The Treasury cash crunch that could cripple the U.S. economy in the coming weeks stems in part from a disappointing tax season, mixed with delayed tax filing deadlines for residents of states like California that sit in designated disaster areas, Akabas said.
Other estimates that point to a potential debt catastrophe in early June also underscore that considerable variability in the X-date will remain — until perhaps just days before the U.S. would officially default — thanks to the often unpredictable nature of federal cash flows.
After Yellen issued her warning last week, the independent Congressional Budget Office also said it sees “a significantly greater risk that the Treasury will run out of funds in early June.”
Mark Zandi, the chief economist for Moody’s Analytics, told senators during a Budget Committee hearing on Thursday that the X-date could fall on June 8. He added that Yellen’s early warning of June 1 is also very possible, as is a “best case scenario” of Aug. 8.

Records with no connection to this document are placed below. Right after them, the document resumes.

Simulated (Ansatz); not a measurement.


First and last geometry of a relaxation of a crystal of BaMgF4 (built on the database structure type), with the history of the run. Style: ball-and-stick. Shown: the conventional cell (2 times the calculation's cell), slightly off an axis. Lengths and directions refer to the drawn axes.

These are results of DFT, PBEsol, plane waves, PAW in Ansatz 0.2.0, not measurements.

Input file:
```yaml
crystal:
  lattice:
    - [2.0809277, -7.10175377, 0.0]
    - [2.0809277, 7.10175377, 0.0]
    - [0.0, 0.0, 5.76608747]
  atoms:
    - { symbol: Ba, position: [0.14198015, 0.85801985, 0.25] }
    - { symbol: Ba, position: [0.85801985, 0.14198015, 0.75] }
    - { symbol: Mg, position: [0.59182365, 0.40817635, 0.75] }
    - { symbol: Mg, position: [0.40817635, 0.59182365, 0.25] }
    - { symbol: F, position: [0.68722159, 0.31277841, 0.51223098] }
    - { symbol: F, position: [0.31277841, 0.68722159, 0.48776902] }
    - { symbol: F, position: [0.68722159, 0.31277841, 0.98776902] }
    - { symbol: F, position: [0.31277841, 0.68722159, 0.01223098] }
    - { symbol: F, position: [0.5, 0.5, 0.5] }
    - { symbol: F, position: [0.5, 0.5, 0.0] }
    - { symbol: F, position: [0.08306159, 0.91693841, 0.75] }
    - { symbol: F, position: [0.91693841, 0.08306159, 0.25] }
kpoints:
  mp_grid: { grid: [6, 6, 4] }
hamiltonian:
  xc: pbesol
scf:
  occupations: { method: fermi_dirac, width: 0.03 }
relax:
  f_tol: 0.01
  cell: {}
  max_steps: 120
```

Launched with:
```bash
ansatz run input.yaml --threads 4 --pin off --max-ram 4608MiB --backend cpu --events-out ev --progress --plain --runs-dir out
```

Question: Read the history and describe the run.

The distress signals from government and outside forecasters have done nothing to jumpstart talks between the White House, which is insisting on a “clean” debt limit increase, and Republicans, who are demanding spending cuts in exchange for lifting the borrowing cap. The Biden administration has refused to negotiate, vowing to keep government funding on a separate track.
A number of Republicans aren’t feeling the pressure either, viewing Yellen’s early June projection as nothing more than a political ploy aimed at squeezing the GOP to swallow a clean debt hike. Akabas said Yellen’s warning is consistent with how the Bipartisan Policy Center is analyzing the situation, however, noting that “no risk is too small a risk to flag.”
“Yeah, I don’t think she’s playing games,” Zandi concurred in an interview last week.
Experts say that financial markets are starting to signal trouble ahead amid the debt standoff, particularly among yields in short-term Treasury securities, and that those cracks will only start to worsen as the country lurches closer to the limit. The U.S. is also at risk of another credit rating downgrade, a painful consequence of the debt ceiling standoff that gripped Washington more than a decade ago.
Pressure from the markets is what may ultimately force action, Zandi said.
“I don’t think lawmakers will act until they’re pushed to act by the stock market and the bond market saying, ‘If you guys don’t, this is what’s going to happen’,” Zandi said. “There’s going to be a lot of red on the screen, a lot of 401Ks are going to be diminished and there’s going to be a lot of angry people.”